Friday, February 29, 2008

Not So Positive Thinking

Two auditions at 10 am today - Sacramento Music Circus's summer season, and a 50th Anniversary tribute concert of an iconic American musical. I go with the former because it's close, in Connecticut, and more suited to my the type than the singing heavy musicals like Sweeney Todd and Evita at SMC. But if things go quickly, maybe I can hit both.

I signed up a week before and I show up before 9:30 so I'm in the first group. It is a rare coed call, and surprisingly, there are more boys than girls, since many ladies chose SMC.

A few minutes after ten we enter the room. The choreographer explains that the director is in a production meeting next door, so after we learn the combination, instead of making cuts as usual, we will be sent out to wait while the other groups learn. Annoying.

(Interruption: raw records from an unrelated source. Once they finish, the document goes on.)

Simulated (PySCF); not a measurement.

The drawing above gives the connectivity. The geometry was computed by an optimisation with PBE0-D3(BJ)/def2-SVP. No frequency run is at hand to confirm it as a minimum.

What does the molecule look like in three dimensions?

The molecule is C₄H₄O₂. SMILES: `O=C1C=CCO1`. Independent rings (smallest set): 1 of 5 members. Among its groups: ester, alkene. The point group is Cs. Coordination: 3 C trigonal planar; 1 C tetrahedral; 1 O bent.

Even more annoying 45 minutes later, after all three groups have learned the combination, we are brought back in and told the director is still in his meeting, so let's just run the dance a few more times to stall. Because we have nothing better to do apparently.

I'm sorry, but when you arrange for over 100 unemployed dancers to be at a certain location, dressed and warmed up at a certain time, you owe them the respect of pausing your meeting with your set designer that could be held at any time and walking a few studios over and not wasting our time.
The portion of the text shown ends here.